PORTLAND – A poll released hours before the first debate between President Bush and John Kerry on Thursday showed both candidates still fighting for a decisive lead in Maine, a key battleground state.

The statewide poll by Strategic Marketing Services found that 42 percent of those surveyed planned to vote or were leaning toward voting for Kerry, a Democrat, compared to 39 percent for Bush, a Republican. Ralph Nader, running as an independent, had 4 percent.

The poll was based on telephone interviews of 400 adults from Sept. 23-27. All were identified as registered voters and likely to vote on Nov. 2. The margin of error was 5 percentage points.

“What we really have here is Kerry hasn’t given people a reason to believe him. He hasn’t closed the deal that Bush should not be re-elected,” said Patrick Murphy, president of Strategic Marketing Services.

The survey suggested the number of undecideds may have grown even as the election nears. It put undecided voters at 15 percent, compared to 11 percent in Strategic Marketing’s last quarterly poll in June.

Broken down by congressional districts, the poll suggested the race was even tighter in the northern district. Maine awards two of its four electoral votes to the statewide winner, and one to the winner of each district.

The results came as no big surprise to observers.

“These polls reflect the conventional wisdom all along that the state leans Democratic in the presidential election but that it’s going to be close. Kerry still has a little bit of work to do, particularly in (northern Maine),” said John Baughman, political science professor at Bates College.

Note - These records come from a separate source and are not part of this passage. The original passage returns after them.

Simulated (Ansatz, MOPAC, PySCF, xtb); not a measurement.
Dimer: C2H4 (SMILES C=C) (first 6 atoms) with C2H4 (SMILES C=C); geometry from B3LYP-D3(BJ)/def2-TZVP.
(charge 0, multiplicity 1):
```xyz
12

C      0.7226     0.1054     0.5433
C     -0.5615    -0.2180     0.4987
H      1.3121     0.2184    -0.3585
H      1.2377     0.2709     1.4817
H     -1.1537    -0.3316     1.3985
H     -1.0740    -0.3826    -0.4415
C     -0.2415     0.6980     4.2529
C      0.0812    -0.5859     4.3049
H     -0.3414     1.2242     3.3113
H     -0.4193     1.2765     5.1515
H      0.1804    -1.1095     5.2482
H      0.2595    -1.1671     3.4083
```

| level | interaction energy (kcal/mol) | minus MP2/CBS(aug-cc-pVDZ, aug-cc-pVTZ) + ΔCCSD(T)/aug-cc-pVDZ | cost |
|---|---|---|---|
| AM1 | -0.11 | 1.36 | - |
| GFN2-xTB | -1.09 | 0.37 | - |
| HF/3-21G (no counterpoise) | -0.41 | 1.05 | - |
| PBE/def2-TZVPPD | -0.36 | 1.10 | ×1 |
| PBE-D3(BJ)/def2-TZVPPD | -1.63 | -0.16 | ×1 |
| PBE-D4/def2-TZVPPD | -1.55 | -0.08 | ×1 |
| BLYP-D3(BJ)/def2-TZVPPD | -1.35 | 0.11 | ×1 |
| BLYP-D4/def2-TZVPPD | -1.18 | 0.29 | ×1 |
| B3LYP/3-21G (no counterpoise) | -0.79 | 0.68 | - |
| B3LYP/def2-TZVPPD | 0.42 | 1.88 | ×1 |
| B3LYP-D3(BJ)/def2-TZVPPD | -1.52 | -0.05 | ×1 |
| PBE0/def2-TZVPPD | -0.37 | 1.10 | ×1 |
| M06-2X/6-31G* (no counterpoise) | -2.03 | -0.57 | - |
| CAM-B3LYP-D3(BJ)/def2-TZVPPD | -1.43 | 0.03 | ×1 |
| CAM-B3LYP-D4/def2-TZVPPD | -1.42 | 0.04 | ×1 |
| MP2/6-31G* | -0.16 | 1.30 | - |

Noteworthy in the poll were numbers suggesting that Bush’s support has grown a bit among women, reflecting a national trend, Murphy said. Both Al Gore and Bill Clinton had strong support among female voters.

“The theory generally tends to be that Bush has scared the you-know-what out of women, especially on terrorism,” Murphy said.

Also, Bush remained competitive in the poll even though 46 percent said Bush didn’t deserve another term. Forty-four percent of respondents said he deserved another term, and 10 percent didn’t know.

“By the time the campaigns have pummeled each other to death, people are probably holding their noses and asking, Which of these two is the lesser of two evils?” Murphy said.

The poll results released Thursday mirror another statewide poll released last week that also showed a tight race.

The poll by Critical Insights put Kerry at 45 percent and Bush at 42 percent among likely voters, while 10 percent remained undecided. The margin of error for that poll was 4.5 percentage points.

One difference in the polls was that the Critical Insights survey showed Kerry had dropped a few points since the last survey. Strategic Marketing’s survey showed Kerry had picked up a few points.